Baptcare Ltd v Australian Nursing and Midwifery Federation
[2024] FWC 3485
•13 DECEMBER 2024
| [2024] FWC 3485 |
| FAIR WORK COMMISSION |
| DECISION |
Fair Work Act 2009
s.418—Industrial action
Baptcare Ltd
v
Australian Nursing and Midwifery Federation
(C2024/8954)
| DEPUTY PRESIDENT COLMAN | MELBOURNE, 13 DECEMBER 2024 |
Application for orders under s 418 – application dismissed
Earlier today, for reasons given on transcript, I dismissed an application made by Baptcare Ltd (Baptcare) under s 418 of the Fair Work Act 2009 (Act) for orders that unprotected industrial action stop or not occur and that it not be organised. I advised the parties that I would issue a written decision recording my reasons.
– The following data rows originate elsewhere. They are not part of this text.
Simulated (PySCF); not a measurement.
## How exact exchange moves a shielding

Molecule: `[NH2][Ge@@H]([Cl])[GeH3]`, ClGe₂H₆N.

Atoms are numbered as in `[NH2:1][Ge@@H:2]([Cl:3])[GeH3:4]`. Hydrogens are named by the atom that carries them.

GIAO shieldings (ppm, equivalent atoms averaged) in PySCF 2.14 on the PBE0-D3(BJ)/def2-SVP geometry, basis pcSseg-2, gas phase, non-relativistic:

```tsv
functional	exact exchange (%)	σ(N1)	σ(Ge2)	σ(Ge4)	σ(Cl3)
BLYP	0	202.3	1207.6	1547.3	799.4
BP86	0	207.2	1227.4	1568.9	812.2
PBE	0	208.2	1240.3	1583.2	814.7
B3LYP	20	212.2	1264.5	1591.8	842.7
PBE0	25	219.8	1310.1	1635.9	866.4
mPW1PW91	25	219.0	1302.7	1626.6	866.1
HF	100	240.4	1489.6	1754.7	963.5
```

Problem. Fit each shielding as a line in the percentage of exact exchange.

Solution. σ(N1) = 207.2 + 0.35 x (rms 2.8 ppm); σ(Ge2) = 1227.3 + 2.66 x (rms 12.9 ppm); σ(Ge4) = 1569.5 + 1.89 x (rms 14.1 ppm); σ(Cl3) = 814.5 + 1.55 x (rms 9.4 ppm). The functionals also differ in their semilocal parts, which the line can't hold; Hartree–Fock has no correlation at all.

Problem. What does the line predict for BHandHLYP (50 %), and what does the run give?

In its application, Baptcare contended that unprotected industrial action had been taken by two of its employees, and that further such action was threatened to be taken by other employees. It contended that the Australian Nursing and Midwifery Federation (ANMF) had been and was organising the unprotected industrial action. Baptcare said that the industrial action that had been taken and that was threatened was unprotected because it was not authorised by the protected action ballot order (PABO) issued by Commissioner Connolly on 15 November 2024 and was not covered by the notice of industrial action given to Baptcare by the ANMF under s 414 of the Act on 6 December 2024. The s 414 notice stated that from 12 December 2024, employees would, among other things, stop work for up to 10 minutes on each occasion to distribute ANMF campaign material to clients, families, visitors and members of the public, and to explain the reasons for the campaign.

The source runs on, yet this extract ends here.